Christian Sgro, Analyst
Perfect. Thank you for the color, Alessio. Thanks for taking my question this morning.
Alessio Artuffo, President and COO
Thank you.
Operator, Operator
Your next question comes from Kevin with Scotiabank. Please go ahead.
Unidentified Participant, Analyst
Hey, there. Good morning. I'm not sure if this was disclosed, but could you remind us what the ACV from new customers was in the quarter?
Alessio Artuffo, President and COO
I'm going to double check that, Kevin. I think not on top of mind. Let me come back to you on that.
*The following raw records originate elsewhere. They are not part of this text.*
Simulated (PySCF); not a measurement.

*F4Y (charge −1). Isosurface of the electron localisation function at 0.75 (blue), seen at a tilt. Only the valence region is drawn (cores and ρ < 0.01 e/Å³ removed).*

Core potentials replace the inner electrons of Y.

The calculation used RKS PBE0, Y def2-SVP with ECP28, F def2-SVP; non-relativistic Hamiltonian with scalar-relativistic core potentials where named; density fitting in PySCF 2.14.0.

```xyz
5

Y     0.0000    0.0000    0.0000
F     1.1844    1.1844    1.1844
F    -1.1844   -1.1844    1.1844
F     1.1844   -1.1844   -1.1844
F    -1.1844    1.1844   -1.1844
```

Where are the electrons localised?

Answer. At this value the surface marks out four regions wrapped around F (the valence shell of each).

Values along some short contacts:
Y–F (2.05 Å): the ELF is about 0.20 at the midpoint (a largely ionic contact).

Unidentified Participant, Analyst
I guess where I'm going with this as we think about going forward, we should expect to see that go up quarter over quarter given the mix of ads will likely skew better towards enterprise in Q4?
Alessio Artuffo, President and COO
Yes, Kevin; generally, the mix can shift. As you move into Q4, larger enterprise deals could cause that figure to increase, as larger segment contributions typically impact ACV positively.
Unidentified Participant, Analyst
I'm just trying to understand for modeling purposes, we can reasonably assume that that goes up?
Alessio Artuffo, President and COO
Correct. The 42 was a weaker net new ACV number since the commercial mid-market segment is contributing to that. As we approach Q4, the enterprise segment's influence will likely increase ACV.
Unidentified Participant, Analyst
Got it. On the commentary, just to be very clear here on the sales cycle being elongated, is it relative to Q2 and Q3? Did you see it getting even longer? How do you think about that going into Q4, and is that reflected in both net ads being pushed out and/or perhaps the starting point of ACV at a new end?
Alessio Artuffo, President and COO
Hi, Kevin. Alessio speaking. It's primarily where a more substantial spend for the company is made; there is more scrutiny on new processes. Buyers often lose track of the processes, leading to delays in decision-making.
Unidentified Participant, Analyst
Okay, understood. Thank you. Appreciate the color.
Claudio Erba, CEO and Founder
Thanks, Kevin.
Operator, Operator
Your next question comes from Nick Agostino with Laurentian Bank. Please go ahead.
Nick Agostino, Analyst
Good morning, everybody. You talked earlier about increasing spend on the sales and marketing side earlier this year. You put greater emphasis on outbound sales. Can you talk about where you are today as far as team size and the contributions you saw in the quarter from your outbound activity, and what further improvements are needed?
Claudio Erba, CEO and Founder
Hi, Nick. Thank you for the question. Outbound is contributing around 20% to 30% of our overall pipeline based on segments. We believe integrating outbound efforts more closely with our sales machine will yield further benefits.
Sukaran Mehta, CFO
Additionally, it’s critical to highlight that our enterprise sales are benefiting from self-sourced deals and partnerships that are also bringing in business to our top line.
Nick Agostino, Analyst
Great. Just one follow-up regarding the MHR expansion partnership. Where are you in context with your other OEMs like Ceridian? Are you gaining more traction with MHR?
Alessio Artuffo, President and COO
The way to think about it is that while Ceridian was our first OEM partner, MHR is progressing more rapidly. They are still smaller compared to others, but our penetration opportunities with them are expanding. We are also integrating more products into our offerings which will enhance our position within their customer base.
Claudio Erba, CEO and Founder
MHR holds a significant share in the UK market and serves the public sector, which is attracting increased demand.
Nick Agostino, Analyst
Okay. Great. Thank you.
Claudio Erba, CEO and Founder
Thanks for attending this earnings call. Let's meet in one quarter. Thanks, everyone, and thanks team.
Operator, Operator
Ladies and gentlemen, this concludes your conference call for today. We thank you for participating and ask that you please disconnect your lines. Have a great day.